Thank you, I understood

Can we solve the problem Save Energy using Binary Search too?

Excuse me for being dumb. But isn't that enough for Draw to not have at least one vertex without edges from it? P.S.About problem B. Sleepy Game

Yes, if there are no vertices without outgoing edges, it must be a draw. However, it may be a draw even when there are no vertices with outgoing edges.

You mean the situation when m = 0, or what? That's a single one, so. Or you ment something else?

For example the graph here https://i.stack.imgur.com/pQxtv.png if you start at node A, the answer would be draw, even though there is a vertex without outgoing edges.

Thanks!

Can someone help me notice whats wrong with my algorithm for DIV2D(Sleepy Game), its failing on testcase 28.

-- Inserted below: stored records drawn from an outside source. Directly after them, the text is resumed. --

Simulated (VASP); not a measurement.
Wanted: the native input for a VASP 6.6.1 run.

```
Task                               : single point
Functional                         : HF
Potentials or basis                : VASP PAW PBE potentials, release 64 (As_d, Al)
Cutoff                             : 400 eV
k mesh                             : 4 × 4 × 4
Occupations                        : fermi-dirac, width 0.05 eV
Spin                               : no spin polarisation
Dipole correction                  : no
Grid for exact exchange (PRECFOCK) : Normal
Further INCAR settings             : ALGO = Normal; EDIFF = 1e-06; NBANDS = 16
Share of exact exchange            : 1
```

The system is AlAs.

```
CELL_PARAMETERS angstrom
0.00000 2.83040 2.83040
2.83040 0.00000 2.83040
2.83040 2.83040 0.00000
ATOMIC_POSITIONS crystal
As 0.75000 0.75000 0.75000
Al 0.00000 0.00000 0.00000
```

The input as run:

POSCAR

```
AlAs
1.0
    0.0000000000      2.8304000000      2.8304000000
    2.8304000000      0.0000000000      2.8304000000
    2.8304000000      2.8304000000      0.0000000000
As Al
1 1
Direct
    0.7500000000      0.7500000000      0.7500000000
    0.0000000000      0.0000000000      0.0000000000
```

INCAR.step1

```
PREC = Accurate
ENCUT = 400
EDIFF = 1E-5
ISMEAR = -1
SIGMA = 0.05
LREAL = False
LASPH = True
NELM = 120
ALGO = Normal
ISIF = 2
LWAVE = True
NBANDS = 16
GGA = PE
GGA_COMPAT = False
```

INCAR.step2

http://codeforces.com/contest/937/submission/36052813

can you explain your approach?

So basically, i just make a graph like you would usually do, then start dfs from the node where the coin is initially positioned. I keep int array 'bio' which tracks 3 things: 0 if the node haven't been discovered yet, 1 if its being discovered and 2 if its fully discovered — this is to detect cycles in a graph, if at any point i get to some node that has edges that connect to a node that is being discovered then a cycle is detected. Now, in dfs function i keep track if the current node has 0 parity and if it doesnt have any outgoing edges — "if(!graph[a].size() && !(path.size() % 2))" and also i have a vector that tracks the path, if a node that has 0 parity and no outgoing edges is found then print the path and exit, if not the check if theres a cycle and print "Draw" otherwise print "Lose". Judging by the test case 28 my code doesnt properly detect a node that has 0 parity and no outgoing edges i guess, since solution finds it and mine outputs "Draw".

Your code is failing for this input. keep one thing in mind that if you re-visit any node from a odd length cycle, your parity will change and thus possibly help you to win.

Expected :

I see, thanks a lot for the help!

Why does this solution in "Sleepy Game" gives TLE in test 20?

Submission: 36210574

Solution to 936C is not clear from the editorial! Can anyone please explain a bit more in detail?

In Div2 D/Div1 B, my submission got Wrong Answer on test 35, please, I need help in why it is WA.

My logic is to start a DFS from vertex

`s`

, and allow each edge to be visited two times atmost, so I can test if any cycle will be useful for Petya to win. And any cycle will make the answer atleast`Draw`

. If there isn't any cycle and all the leaves vertices don't make Petya the winner, then answer is`Lose`

, beacause it is impossible to make 10^6 moves in 2*10^5 edges which atmost will be visited one time.niyaznigmatul can you show your code? (Div2 B);

In problem can we just find a max prime in range k+1 to n and print it

Just a note: the main idea of using "states" in Div2 Problem D/ Div1 Problem B is that any vertex in the winning path is visited atmost twice in the original graph (each with different parity), as if it visits multiple times with the same parity, we can just use the first occurrence of that parity and continue.